The Journal of Practice Theory
Vol 1.
Essays
DOI: 10.71936/3jpf-vy39
ISSN 3050-0370
Gendering Practices: Feminist Perspectives Transforming Practice Theory
Barbara Poggio[1] – Sociology and Social Research, University of Trento
Abstract
In this essay I intend to explore the intertwining of feminist and gender perspectives and practice theory, highlighting their mutual contributions and potential synergies. On the one hand, a practice-based approach offers a relevant framework for studying gender, shifting the focus of analysis to actual activities, situated actions, and material arrangements. On the other, feminist research, which has long proposed a conceptualisation of gender as social practice, can enrich the debate on practices, bringing to light the ways in which power and inequality are woven into the fabric of practices. Finally, I will attempt to outline some directions for future research that bridge practice theory and feminist research, foregrounding embodiment and the intertwining of power and materiality.
Keywords
feminism, gender, power, transformation
Introduction
The study of practices has become a cornerstone of contemporary social theory and research, offering a powerful lens to understand how social and organisational life is enacted through embodied, material, and situated actions. Yet, despite its focus on the dynamics and processes of everyday life, practice theory has paid limited attention to power dimensions and to gender issues in particular. Feminist scholarship, with its longstanding attention to how gender operates as both a structure and a practice, provides valuable tools to address this gap. By framing gender as a social practice, feminist studies not only align with core tenets of practice theory but also challenge its inattention to the dimensions of gender and power, bringing to light the ways in which power and inequality are woven into the fabric of practices. This contribution intends to explore this productive intersection, illustrating how feminist perspectives and gender studies can expand the analytical potential of practices theory while also deepening our understanding of the gendered dimensions of social life.
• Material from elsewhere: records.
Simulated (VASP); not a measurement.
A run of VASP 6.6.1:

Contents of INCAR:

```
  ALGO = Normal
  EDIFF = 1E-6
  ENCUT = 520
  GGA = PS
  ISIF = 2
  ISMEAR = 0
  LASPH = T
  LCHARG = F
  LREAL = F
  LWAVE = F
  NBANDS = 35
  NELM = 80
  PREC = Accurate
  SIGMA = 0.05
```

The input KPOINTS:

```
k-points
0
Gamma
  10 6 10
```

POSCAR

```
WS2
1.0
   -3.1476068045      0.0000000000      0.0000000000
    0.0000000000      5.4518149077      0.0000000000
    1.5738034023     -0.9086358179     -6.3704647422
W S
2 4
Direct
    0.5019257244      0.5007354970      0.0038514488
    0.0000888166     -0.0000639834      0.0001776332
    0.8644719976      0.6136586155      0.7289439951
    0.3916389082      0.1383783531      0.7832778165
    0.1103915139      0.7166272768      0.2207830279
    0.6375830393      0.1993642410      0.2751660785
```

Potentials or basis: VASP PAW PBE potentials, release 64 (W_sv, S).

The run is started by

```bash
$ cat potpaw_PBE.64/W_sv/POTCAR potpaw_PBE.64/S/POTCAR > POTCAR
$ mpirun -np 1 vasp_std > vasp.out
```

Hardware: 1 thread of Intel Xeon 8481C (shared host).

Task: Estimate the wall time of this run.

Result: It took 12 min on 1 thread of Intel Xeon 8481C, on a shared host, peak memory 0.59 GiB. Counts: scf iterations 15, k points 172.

Feminist Approaches and Practice Theories: A Fruitful Dialogue
Since its early developments, practice theory has highlighted the role of materiality and the body in the reproduction of social structures. By focusing on everyday practice – repetitive and embodied actions that individuals engage in – it offers a way to understand the role of practices as mediators between individual agency and social structure, showing that social and organisational realities are continuously constructed through practices, while also being shaped by them. Practice theory has brought significant insights into the ways social life is enacted through embodied and material activities. However, while it has been invaluable in shifting the focus from individual agency to the collective and habitual dimensions of social action, it has often overlooked the power relations that shape, and are shaped by, social practices (Watson 2017).
A particularly important prompt in this direction, whose relevance, however, has not always been recognised within the debate, comes from the feminist perspective and from gender studies, especially regarding the role of power relations. They have made it possible to overcome the traditional essentialist view of male and female as ascriptive and static individual traits, progressively shifting the focus to gender as process and iterative practice, constructed through everyday practices and embedded in the social texture (Poggio 2006). In this perspective, social practices - whether related to work, organizations, family, sexuality, care or other domains - are never neutral; rather, they are structured by power relations that reproduce and enforce gender hierarchies. Analysing such practices through a gender perspective allows us to uncover how they maintain women's unequal social, economic, and political positions, often rendering women's labour invisible or undervalued.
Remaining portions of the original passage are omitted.